Charlotte, North Carolina-based Duke Energy will not come to the rescue of an abandoned $9 billion nuclear power plant in Jenkinsville, S.C.
“We looked at this from every angle, and we concluded that it is not feasible for us to take on,” a Duke spokesperson told reporter Thad Moore of The (Charleston, S.C.) Post and Courier.
What does this mean?
That South Carolina governor Henry McMaster‘s bid to revive this project – a testament to failed government intervention in the energy sector of the economy – is doomed.
“It’s over. Duke was the best shot,” a source familiar with the ongoing negotiations told us.
Last month, government-run utility Santee Cooper announced it was pulling out of the project – eight days after it announced proposed rate increases on consumers with the stated intention of subsidizing the nuclear facility.
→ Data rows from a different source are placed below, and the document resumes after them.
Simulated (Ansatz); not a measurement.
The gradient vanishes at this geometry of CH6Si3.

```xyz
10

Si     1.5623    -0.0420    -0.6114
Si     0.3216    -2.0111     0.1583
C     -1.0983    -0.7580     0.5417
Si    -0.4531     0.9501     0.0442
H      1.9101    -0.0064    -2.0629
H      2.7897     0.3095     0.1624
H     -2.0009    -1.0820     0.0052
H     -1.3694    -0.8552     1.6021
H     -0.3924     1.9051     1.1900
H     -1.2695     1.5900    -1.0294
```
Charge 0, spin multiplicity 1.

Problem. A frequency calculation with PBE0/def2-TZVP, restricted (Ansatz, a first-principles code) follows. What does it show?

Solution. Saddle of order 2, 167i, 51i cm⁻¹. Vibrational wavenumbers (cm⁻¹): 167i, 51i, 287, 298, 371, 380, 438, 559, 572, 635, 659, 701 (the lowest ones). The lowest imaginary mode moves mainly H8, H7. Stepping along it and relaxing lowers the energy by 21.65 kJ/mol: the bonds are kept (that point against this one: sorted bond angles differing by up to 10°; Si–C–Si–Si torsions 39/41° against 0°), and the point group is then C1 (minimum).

The state-owned utility’s decision killed an estimated 5,600 jobs, squandered billions of dollars in investment (including more than $2 billion raised through rate increases on consumers), threw the state’s energy future into chaos, cost Santee Cooper its credit rating and prompted a class action lawsuit against SCANA, the private sector utility that had been partnering with Santee Cooper on the project.
It has also unleashed fresh political hell on politicians like McMaster and S.C. State Senate president Hugh Leatherman, who have been forced to scramble for cover in the aftermath of the fallout (see here, here and here).
Summing the situation up? This quote from one of our legislative sources …
Think about this: They spent $9 billion on something nobody wants to buy. Or even be given. They can’t even give away something they spent $9 billion on.
Vintage South Carolina, isn’t it?
Everything our leaders touch turns to … well, you know.
Last week McMaster – a wholly owned subsidiary of the state’s failed energy bureaucracy – claimed he had “heard from a number of entities that either have expressed an interest in purchasing Santee Cooper, in whole or in part, or have inquired regarding Santee Cooper’s ownership interest in V.C. Summer.”
In addition to Duke, McMaster reportedly approached two other companies – Richmond, Virginia-based Dominion Energy and Atlanta, Georgia-based Southern Company – in the hopes of getting them to consider taking on the project. Despite massive market capitalizations that dwarf both Santee Cooper and SCANA, neither appears likely to do so.
Dominion is in the midst of a long-term debt reduction plan – one that could very likely result in the energy provider shutting down its existing nuclear power facilities. Meanwhile Southern recently took over the Vogtle expansion project in Burke County, Georgia – another next-generation twin-reactor project that was being built by now-bankrupt Westinghouse.
The Vogtle project has already required extensive federal assistance – and Southern and its partners are looking for additional federal money to complete it.
“I’m guessing that a company looking for one federal bailout probably isn’t in the market for a project that would require a second federal bailout,” one of our sources noted.
Where does that leave South Carolina citizens? Where they’re always left … holding the bag.